Bolivian Graffiti
Daniel Finn
In his History of Contemporary Italy 1943-80, Paul Ginsborg quotes an American officer based in the peninsula after the war who found the skewed priorities of the natives rather disturbing: ‘The Italians can tell you the names of the ministers in the government but not the names of the favourite products of the celebrities of their country. In addition, the walls of the Italian cities are plastered more with political slogans than with commercial ones.’
In contemporary Bolivia the ratio of political slogans to commercial ones is at least ten to one, and that’s being generous to the ad hoardings. From the moment you hop in a taxi from the airport in El Alto and follow the plunging road down into the centre of La Paz, you’re bombarded with slogans and images, singing the praises of Evo Morales, his MAS party, el pueblo, socialism, May Day, the working class, and a whole host of other things that were meant to be so 20th century. By the time the first commercial poster appears (a Samsung hoarding on the side of a derelict factory), you want to jeer derisively.
It doesn’t let up as you make your way around the country. At the ruins of Tiwanaku, high on the Andean plateau, there’ll be a few stickers bigging up the MAS. Deep in the rainforest, you can still find the party’s candidate for governor beaming at you from a poster. Look out of the window as your bus crawls forward, a hundred miles from the nearest big town, and someone will have found the time to paint the blue and yellow colours of the MAS on a piece of rock.
Occasionally you can spot a faded slogan from a now-vanquished president or party (Banzer, the MNR), but mostly the partisans of evoísmo hold sway. The commercial posters aren’t safe either. In one southern town, an ad for Tigo – the chief mobile phone network – was painted over to read ‘contigo somos MAS’ (‘with you we are MAS’). The traffic goes both ways: Vittal, a bottled-water company, has lifted the motto of Cochabamba’s water war (‘el agua es vída’) so that its labels now boast ‘el agua es VITTAL’.

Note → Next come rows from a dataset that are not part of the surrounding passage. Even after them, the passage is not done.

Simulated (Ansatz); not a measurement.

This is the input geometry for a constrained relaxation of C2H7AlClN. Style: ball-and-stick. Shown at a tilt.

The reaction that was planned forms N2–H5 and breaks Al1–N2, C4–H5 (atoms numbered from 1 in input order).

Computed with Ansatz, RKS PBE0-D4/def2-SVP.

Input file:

It wasn’t until I was in Tarija, one of the opposition strongholds, that visual culture returned to its familiar pattern: plenty of ads with shiny white teeth, and glossy posters hawking the wares of the opposition alliance without relinquishing the safe ground of fluffy generalities. Such electrifying slogans as ‘Tarija’s doing well!’ and ‘The change continues!’ made me feel right at home, as Fianna Fáil had used a similar tagline during the 2002 election in Ireland. The pictures of the local political hierarchy made them look like the sort of men who’d kiss a baby, take a bribe or burn down their country for the insurance money given the chance. Yet even in Tarija, you only had to walk a short distance from the city centre to find yourself in MAS territory, where the jerry-built houses were adorned with blue and yellow paint and the usual messages.
In Cochabamba, the mural monopoly was broken by a strange assortment of groups, though the MAS still had its share of wall space. A youth movement calling itself La Falange and appealing for ‘youth with conviction’ to stand by ‘God, fatherland and family’ jostled for space with evangelical Christians who promised a life ‘libre de Satanísmo!’ An anarchist challenged both camps with the message ‘No God, no fatherland, no love – liberty!’ Some partisan of the once mighty MNR party had scrawled ‘MNR – we will return!’ around the town. In the main square, a stall marking the first anniversary of the coup in Honduras stood beside a group of evangelicals selling pamphlets.
Liberal critics of Morales (who’s just back from a liberal-baiting state visit to Iran) say we should be wary of a charismatic leader with a gift for rhetoric who speaks before huge crowds of people and becomes the focus of their hopes for change. For some reason this principle doesn’t apply to Obama or Blair, but I suppose they have their reasons (charisma must seem less threatening when it comes with a law degree). Still, there are worse things than charisma: in a café in La Paz I overheard a conversation between a Bolivian student and her North American friends; the Bolivian girl said indignantly (in perfect English) that before Morales was elected, ‘there was never any trouble with the Indians, but now he’s made them so hateful with all his talk about the past, and I’m sure he doesn’t even speak Aymara!’ One of the North American girls made some similarly profound observations about the US: ‘I don’t really understand the way it is with black people in our country, it’s OK for them to call each other “nigger”, but if we were to do it, that would be racism.’ Well quite.
It doesn’t seem as if Morales’s supporters are content to follow the example of the Obamaniacs and wait for salvation to come from the presidential palace. It was a common theme in the press that last year’s overwhelming re-election was a double-edged sword for Morales: having sent him back into office with such a thumping majority, and backed his government against the old elites when they tried to bring it down in 2008, supporters of the MAS now expect the president to deliver the goods in his second term, and intend to make their presence felt if he disappoints them. The blockades that shut down Potosí a few weeks after I passed through may be the start of a trend.